The following op-ed appeared in the January 8, 2012 edition of the Washington Post.
Ten years ago today, President Bush signed the No Child Left Behind Act. The law has improved American education in some ways, but it also still has flaws that need to be fixed.
No Child Left Behind (NCLB) for the first time exposed achievement gaps and created a conversation about how to close them. The law has held schools accountable for the performance of all students no matter their race, income level, English-proficiency or disability. Schools can no longer point to average scores while hiding an achievement gap that is morally unacceptable and economically unsustainable.

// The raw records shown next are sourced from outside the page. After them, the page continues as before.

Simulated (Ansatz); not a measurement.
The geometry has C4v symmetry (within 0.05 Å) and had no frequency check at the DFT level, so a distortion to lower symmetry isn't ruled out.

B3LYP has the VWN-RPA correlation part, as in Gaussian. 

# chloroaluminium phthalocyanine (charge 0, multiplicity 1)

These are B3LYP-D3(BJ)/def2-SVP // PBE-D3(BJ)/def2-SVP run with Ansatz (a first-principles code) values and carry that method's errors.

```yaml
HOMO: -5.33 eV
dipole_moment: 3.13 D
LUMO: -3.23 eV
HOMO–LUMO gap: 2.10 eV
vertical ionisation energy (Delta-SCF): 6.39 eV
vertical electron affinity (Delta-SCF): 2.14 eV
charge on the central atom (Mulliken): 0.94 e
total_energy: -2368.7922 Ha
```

But NCLB has significant flaws. It created an artificial goal of proficiency that encouraged states to set low standards to make it easier for students to meet the goal. The act’s emphasis on test scores as the primary measure of school performance has narrowed the curriculum, and the one-size-fits-all accountability system has mislabeled schools as failures even if their students are demonstrating real academic growth. The law is overly prescriptive and doesn’t allow districts to create improvement plans based on their unique needs. It also has not supported states as they create teacher evaluation systems that use multiple measures to identify highly effective teachers and support the instructional improvement of all teachers.
The question today is how to build on NCLB’s success and fix its problems. Fortunately, states are leading the way. In Washington, we need to do everything we can to support their work.
Over the past two years, 45 states and the District of Columbia have shown tremendous courage by raising their academic standards to measure whether students are truly prepared for success in college and careers. To measure students’ progress toward those standards, 44 states and the District are working together to create assessments based on the common set of standards developed by educators, governors and state education chiefs. What’s more, states and school districts have adopted bold and comprehensive reforms to support academic achievement for all students. These reforms are improving teacher and principal evaluation and support, as well as turning around low-performing schools and expanding access to high-quality schools.
Unfortunately, the law is unintentionally creating barriers for these reforms. States that have chosen to raise standards will soon need to explain why student scores are dropping. Instead, they should be able to highlight students’ academic growth. School districts are stuck using NCLB’s definition of a highly qualified teacher based solely on paper credentials, without taking into account the teacher’s ability to improve student learning. And the law continues to encourage schools to narrow curriculum at the expense of important subjects such as history, civics, science, the arts and physical education. After 10 years of these flawed policies, our nation’s teachers and students deserve better.
President Obama is offering states flexibility from NCLB in exchange for comprehensive plans to raise standards; to create fair, flexible and focused accountability systems; and to improve systems for teacher and principal evaluation and support. This flexibility will not give states a pass on accountability. It will demand real reform.
So far, 39 states, the District of Columbia and Puerto Rico have expressed interest in this flexibility. The Education Department is working with the first group of applicants.
Although Congress has begun the process of reauthorizing NCLB, we can’t wait for the extended legislative process to be completed. States and school districts need relief from NCLB right now.
Congress has yet to act even though No Child Left Behind is four years overdue for renewal. Education reform requires elected officials from both sides of the aisle to come together. We can’t let partisan politics stand in the way.
One way or another, NCLB needs significant changes. Our states and schools deserve flexibility from its teach-to-the-test culture and one-size-fits-all accountability system.
Even as we work with states to offer flexibility from existing law, the Obama administration will support a bipartisan effort by Congress to create a law that supports a well-rounded education while holding schools, districts and states accountable for results.
We all need to work together so that 10 years from now, America’s children will have the sort of federal education law they so richly deserve — one that challenges them to achieve to high standards, and provides them with the highly effective teachers and principals who can prepare them for success in college and the workforce.
Arne Duncan is the U.S. Secretary of Education.